What restricting saves does instead is force me to live with the game’s mistakes. There was a lengthy battle where I needed to fight and kill a bunch of archers. I needed to do this mostly unscathed, too, because — having played past this point and reverted to a save here — I knew I wouldn’t get an opportunity to heal before another tough fight. With a save game just prior to the archer fight, I tried repeatedly to kill all the archers while maintaining most of my health. And the reason I couldn’t seem to get it done was simple — the Archers were at the top of some stairs, and the game has hideous collision detection issues… particularly when it comes to stairs. Eventually I got it done, drawing deep on my old school bunny hopping skills to defeat the steps before cheesing my way through the archers, but until then I was boned.
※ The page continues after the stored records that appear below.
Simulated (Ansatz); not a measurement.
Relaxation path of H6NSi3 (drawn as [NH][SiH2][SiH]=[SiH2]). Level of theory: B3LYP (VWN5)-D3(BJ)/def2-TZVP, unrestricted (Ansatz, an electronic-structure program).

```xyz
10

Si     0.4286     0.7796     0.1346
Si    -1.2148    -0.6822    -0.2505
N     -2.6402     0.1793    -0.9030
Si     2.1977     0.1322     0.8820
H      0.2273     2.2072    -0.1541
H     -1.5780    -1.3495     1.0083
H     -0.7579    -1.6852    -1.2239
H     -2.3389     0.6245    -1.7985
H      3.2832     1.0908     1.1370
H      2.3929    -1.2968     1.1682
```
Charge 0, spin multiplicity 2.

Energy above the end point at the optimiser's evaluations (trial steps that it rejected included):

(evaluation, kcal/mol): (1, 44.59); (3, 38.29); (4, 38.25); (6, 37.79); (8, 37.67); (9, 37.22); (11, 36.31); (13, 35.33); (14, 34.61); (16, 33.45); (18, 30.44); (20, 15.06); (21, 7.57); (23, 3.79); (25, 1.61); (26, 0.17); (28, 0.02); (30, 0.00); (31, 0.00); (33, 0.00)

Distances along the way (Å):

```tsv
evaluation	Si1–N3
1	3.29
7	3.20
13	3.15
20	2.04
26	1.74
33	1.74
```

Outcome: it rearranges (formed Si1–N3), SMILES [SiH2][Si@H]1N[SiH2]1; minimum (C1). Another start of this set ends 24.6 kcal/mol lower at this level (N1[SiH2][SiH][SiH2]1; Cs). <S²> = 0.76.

I’ve lost hours in this game to stupid bugs. One time after a fast travel encounter I found my character had become unbound by the laws of physics. He slid, frictionless, into a bush and then off into the air before landing in a pile of bones and mush a few hundred metres away. I’ve failed quests as I was turning them in because of a bug, lost countless minutes searching the ‘quest area’ marked by the game only to find the objective was technically outside of it, somehow missed a ‘trigger’ resulting in my climbing up and down a dozen or so ladders repeatedly, gotten trapped in bushes on the side of a mountain, ‘missed’ sword swings that clipped through my enemy, been ‘caught’ stealing when I had stolen nothing and seen the notification telling me I was harming my reputation in an area when I hadn’t committed any sin so many times I ignore it now.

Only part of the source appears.